Key facts
- Medtronic reported Q4 revenue of $9.81 billion, exceeding estimates.
- Q4 adjusted EPS was $1.55, surpassing the consensus estimate.
- Full-year organic revenue growth of 5.8% was the company's best in a decade.
- FY27 adjusted EPS guidance of $5.90-$6.00 missed the analyst estimate.
- Medtronic raised its quarterly dividend to $0.72 per share.
- Mizuho and Needham lowered their stock price targets for Medtronic.
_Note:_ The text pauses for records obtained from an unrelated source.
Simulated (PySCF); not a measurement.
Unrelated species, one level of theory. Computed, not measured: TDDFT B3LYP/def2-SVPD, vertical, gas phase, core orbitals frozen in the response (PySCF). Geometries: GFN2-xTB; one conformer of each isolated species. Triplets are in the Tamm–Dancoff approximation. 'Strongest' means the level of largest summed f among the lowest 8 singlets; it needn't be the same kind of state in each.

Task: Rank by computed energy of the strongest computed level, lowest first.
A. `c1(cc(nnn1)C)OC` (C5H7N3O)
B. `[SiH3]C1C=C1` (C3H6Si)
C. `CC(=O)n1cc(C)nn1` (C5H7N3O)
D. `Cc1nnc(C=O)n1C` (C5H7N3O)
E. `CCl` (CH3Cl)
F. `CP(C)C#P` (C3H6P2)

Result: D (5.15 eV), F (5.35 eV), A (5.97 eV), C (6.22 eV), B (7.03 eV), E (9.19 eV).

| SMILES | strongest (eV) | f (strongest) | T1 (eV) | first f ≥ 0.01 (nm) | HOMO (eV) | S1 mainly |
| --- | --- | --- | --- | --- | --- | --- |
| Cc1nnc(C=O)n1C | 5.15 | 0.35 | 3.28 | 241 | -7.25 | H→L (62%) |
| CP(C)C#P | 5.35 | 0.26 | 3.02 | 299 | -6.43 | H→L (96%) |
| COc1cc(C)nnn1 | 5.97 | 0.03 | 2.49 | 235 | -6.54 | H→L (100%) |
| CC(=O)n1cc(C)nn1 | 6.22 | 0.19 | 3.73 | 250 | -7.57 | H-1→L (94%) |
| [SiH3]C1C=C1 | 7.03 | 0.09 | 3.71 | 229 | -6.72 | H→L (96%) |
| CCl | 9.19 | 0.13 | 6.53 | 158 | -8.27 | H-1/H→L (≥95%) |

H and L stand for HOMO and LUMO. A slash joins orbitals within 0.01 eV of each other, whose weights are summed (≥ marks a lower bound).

Medtronic plc reported fourth-quarter fiscal year 2026 revenue of $9.81 billion, surpassing Wall Street's estimate of $9.63 billion. Adjusted earnings per share (EPS) of $1.55 also edged past the consensus estimate of $1.54. The company achieved its strongest full-year organic revenue growth in a decade, at 5.8%, reaching $36.4 billion for FY26. However, Medtronic's fiscal year 2027 adjusted EPS guidance of $5.90–$6.00 fell short of analysts' $6.06 estimate. Management flagged expected tariff headwinds of approximately $300 million for FY27. The cardiovascular segment was a key driver, with revenue rising 13.8% to $3.8 billion. Medtronic also raised its quarterly dividend to $0.72 per share, a 1.4% increase. Separately, Mizuho lowered its stock price target for Medtronic to $100 due to valuation concerns. Needham has also lowered its stock price target for Medtronic to $101, based on peer multiples analysis. Medtronic projects 6.75%-7.25% organic revenue growth for fiscal year 2027, factoring in a $250 million tariff impact. BTIG has upgraded Medtronic based on its performance in FY26 Q4, which exceeded expectations.